With tears in his eyes, Joe offers a prayer to God. And here’s what surprised me. He’s doesn’t ask God to send something or someone to rescue them. He doesn’t ask for help. He doesn’t ask for anything. He offers, instead, a prayer of thankfulness.  It’s all he can bring himself to say: “Dear God, whose name I do not know, thank you for my life. I forgot how big … Thank you for my life.” The sheer beauty of the rising moon astonishes him and points him to the Creator. All he can do in return for this wonder is to offer thanks.

This doesn’t end his search, and there are a number of other things that he and the girl, Patricia, decide to try by faith. But suddenly they find that they have a belief that there is something or someone out there that is worth believing in. Why? Simply because they exist and simply because of the miracle that is Creation around them.

Life itself becomes a joy, even though there is still something wrong and something missing. Awakening to the most powerful inner desire that we have – a desire for something more meaningful than the world of men has to offer us – this is not a subject that Hollywood movies usually explore. How did they even get away with this sort of thing? Aren’t they just supposed to put in laugh gags instead?

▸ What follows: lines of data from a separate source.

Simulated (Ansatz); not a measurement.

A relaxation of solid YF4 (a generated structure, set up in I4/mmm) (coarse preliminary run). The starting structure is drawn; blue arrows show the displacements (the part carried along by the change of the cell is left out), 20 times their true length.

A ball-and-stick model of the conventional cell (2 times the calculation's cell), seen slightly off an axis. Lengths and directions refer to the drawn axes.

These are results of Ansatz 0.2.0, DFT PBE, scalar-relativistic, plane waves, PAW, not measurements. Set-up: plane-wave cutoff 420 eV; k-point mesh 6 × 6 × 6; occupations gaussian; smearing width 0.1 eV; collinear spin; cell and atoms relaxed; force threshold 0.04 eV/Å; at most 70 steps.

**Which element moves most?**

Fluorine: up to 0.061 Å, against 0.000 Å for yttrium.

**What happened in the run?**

It is quite often that, in reading the very articulate C.S. Lewis, you will read him repeatedly attempting to describe something that Lewis himself finds very difficult to put into words. He tried to describe it as a “stab of joy.” Lewis also used the term “sehnsucht” a German word that could only be defined in English as a “haunting longing” or “desire for joy.”

“There arose at once, almost like heartbreak, the memory of Joy itself. . . . The distance of the Twilight of the Gods and the distance of my own past Joy, both unattainable, flowed together into a single, unendurable sense of desire and loss. . . . And at once I knew that to ‘have it again’ was the supreme and only important object of desire.”
– C.S. Lewis, from his autobiography, Surprised by Joy

This same desire is evident in the characters in Joe Versus the Volcano.  Joe is looking for something missing in his life.  The closest he gets to it is when he sees the beauty of creation around him. But he knows it’s real – and it becomes a reason to have faith. Patricia describes herself and her sister as “soul sick.” She describes this condition to Joe as being very vulnerable, and says that if he had slept with her sister and taken advantage of her, she would have known something about him. Since he didn’t, she also knows something about him – that he also, at least, partly understood what it meant to be soul sick.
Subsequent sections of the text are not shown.